For many media companies,  online distribution has been seen as a practical solution to audience fragmentation. Those who are not interested in primetime content can satisfy their needs by shows that are available online, on-demand. The problem with this “long tail” solution is finding the right content for these fragmented audiences. Going through an extensive catalogue of different tv and radio shows won’t bring you any closer to satisfaction than simply succumbing to the alluring yet numbing power of  American Idol or Big Brother.

The solution to this particular problem is, naturally, personalization. In an interview for Wired, Netflix’s Neil Hunt stated that in the future, Netflix’s recommendation algorithm will be so accurate that it will be able to give users “one or two suggestions that perfectly fit what they want to watch now.”

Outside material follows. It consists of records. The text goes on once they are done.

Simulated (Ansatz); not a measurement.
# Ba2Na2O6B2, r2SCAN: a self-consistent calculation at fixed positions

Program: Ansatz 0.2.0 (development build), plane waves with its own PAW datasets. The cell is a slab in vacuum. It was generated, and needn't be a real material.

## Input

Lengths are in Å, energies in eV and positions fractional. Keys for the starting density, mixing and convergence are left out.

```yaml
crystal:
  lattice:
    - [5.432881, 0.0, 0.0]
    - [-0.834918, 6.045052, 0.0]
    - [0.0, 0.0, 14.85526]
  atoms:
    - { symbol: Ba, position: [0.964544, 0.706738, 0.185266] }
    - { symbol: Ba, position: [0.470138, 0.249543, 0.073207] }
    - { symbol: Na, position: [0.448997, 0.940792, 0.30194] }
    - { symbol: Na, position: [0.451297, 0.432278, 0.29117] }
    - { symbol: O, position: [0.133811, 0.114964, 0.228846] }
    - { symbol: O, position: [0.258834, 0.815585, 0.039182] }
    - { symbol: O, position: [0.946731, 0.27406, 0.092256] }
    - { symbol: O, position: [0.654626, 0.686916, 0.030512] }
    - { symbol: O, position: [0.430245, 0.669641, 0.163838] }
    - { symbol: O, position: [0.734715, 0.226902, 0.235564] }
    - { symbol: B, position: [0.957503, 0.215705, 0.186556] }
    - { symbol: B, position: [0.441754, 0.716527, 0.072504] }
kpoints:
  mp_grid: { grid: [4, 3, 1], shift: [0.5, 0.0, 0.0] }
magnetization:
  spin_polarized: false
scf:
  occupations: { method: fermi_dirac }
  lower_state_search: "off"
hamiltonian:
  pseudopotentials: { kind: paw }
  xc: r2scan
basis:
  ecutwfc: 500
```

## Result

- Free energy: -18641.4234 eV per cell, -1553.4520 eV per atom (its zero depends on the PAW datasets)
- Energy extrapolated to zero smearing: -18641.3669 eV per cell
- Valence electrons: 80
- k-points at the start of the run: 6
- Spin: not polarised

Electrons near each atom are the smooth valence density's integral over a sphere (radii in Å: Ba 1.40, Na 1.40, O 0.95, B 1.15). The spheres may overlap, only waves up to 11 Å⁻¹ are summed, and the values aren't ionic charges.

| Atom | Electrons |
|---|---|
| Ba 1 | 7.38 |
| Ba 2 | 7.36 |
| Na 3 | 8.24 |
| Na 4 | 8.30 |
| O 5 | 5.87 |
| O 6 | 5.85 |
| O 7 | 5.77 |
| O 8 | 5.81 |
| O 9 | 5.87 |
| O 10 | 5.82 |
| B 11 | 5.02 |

Obviously, Netflix is not there yet:

Huffington post
Source: Huffington post

Snide remarks aside, Hunt’s vision is probably true, but not because Netflix is about to find the golden piece of code that will make this prediction of the future reality, but simply because media consumption is very, very predictable. In a Harvard Business School study from 2008, Anita Elberse found that the top 10 % of songs on the music streaming service Rhapsody accounted for 78 % of all plays and that the top 1 % accounted for nearly one-third of all plays (cited in Misunderstanding the Internet, 2012). The tail had gotten longer, sure, but the big profits were still made where the tail was the thickest. A quick glance at YouTube statistics would confirm this.

“Predicting” that people will want to see Game of Thrones after seeing the Walking Dead isn’t difficult, it’s just … probable. Personal preferences play in, of course, but I don’t think I’m going out on a limb when I say that 10 viewing profiles with appropriate standard recommendations would fulfil 90 % of all viewers’ needs.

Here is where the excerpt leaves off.